On Tue, 27 Jul 2021 16:41:03 +0100
Mark Fortescue via clamav-users <clamav-users@lists.clamav.net> wrote:

> Hi Joel,
> 
> One quick answer to why people do not upgrade the OS is that the 
> hardware does not support the upgrade (mostly due to memory and x86_64).
> 
> I work with embedded systems where the code is very specific to the 
> hardware so new hardware is not an option.
> 
> For others it may just be the hassle of starting setting up a new OS and 
> fixing all the distribution bugs/annoyances that get installed with each 
> new OS all over again.
> 
> Regards
>       Mark.


In my case, I can't simply upgrade to the latest Debian (or any other distro), 
as one of the systems is our home firewall and gateway -- with iptables, 
multi-LAN routing (with local DNS), a bit of bridging, encrypted tunnels to 
elsewhere, etc. This means we would lose *all* Internet connectivity for who 
knows how long if I tried an in-place upgrade.

So the only way to move forward seems to be to rebuild our system on separate 
hardware. I have started this on hardware I already mainly have (being retired, 
and thus without corporate budget or staff). Then I plan get the new build more 
or less working, and hope that I don't have to move cables between the old and 
new (and change IP addresses back and forth) more than a few times, thereby 
only having a few short periods of time without Internet connectivity.
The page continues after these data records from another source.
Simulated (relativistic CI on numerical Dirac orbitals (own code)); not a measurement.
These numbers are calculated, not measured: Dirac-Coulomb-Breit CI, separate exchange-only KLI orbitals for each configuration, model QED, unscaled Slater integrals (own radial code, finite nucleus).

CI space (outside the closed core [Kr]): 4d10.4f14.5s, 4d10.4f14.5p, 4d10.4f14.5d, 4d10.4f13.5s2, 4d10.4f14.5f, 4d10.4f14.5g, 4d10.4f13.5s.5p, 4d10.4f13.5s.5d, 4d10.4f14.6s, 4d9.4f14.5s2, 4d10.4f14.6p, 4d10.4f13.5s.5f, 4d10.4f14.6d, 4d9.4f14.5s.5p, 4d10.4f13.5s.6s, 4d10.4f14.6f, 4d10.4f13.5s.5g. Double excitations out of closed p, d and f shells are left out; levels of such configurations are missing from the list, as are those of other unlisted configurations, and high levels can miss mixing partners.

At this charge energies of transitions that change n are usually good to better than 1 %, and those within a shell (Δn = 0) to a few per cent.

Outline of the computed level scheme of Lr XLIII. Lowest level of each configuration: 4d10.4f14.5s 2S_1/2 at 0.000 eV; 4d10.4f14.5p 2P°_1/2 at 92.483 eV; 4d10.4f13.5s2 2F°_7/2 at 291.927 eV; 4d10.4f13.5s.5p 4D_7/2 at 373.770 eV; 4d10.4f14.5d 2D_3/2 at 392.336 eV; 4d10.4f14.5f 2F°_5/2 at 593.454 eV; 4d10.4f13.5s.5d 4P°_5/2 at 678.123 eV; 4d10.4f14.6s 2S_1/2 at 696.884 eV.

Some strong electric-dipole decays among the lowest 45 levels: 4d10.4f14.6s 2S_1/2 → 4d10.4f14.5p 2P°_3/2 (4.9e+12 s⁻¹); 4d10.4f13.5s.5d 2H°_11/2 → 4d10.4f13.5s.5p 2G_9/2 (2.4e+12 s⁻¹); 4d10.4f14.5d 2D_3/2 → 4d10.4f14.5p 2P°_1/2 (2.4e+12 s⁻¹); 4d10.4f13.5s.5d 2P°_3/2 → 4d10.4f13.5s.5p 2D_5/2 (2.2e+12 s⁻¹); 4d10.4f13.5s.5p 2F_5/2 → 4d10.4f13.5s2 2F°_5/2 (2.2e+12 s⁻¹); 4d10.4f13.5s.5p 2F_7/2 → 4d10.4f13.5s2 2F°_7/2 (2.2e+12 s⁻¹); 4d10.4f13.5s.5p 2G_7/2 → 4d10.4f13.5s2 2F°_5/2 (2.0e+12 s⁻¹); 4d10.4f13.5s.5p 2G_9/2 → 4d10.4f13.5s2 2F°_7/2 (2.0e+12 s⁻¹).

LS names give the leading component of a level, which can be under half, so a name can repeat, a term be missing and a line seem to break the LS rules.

Finally, building this new system is made even more difficult by the fact that 
iptables has recently been replaced by nftables, whose native syntax has been 
"improved" to be quite different. There is, at least, a legacy iptables 
interface to it, and it may actually be behaviorally identical to the old 
iptables for my > 2000 custom rules (built up over a dozen years) which govern 
LAN[i] <=> LAN[j] and LAN[i] <=> Internet routing and firewalling.

P.S. The last time I upgraded our firewall, from x86 to x86_64, at least 
iptables was quite compatible with ipchains, and Linux as a whole was still in 
the early stages of its exponential growth in complexity.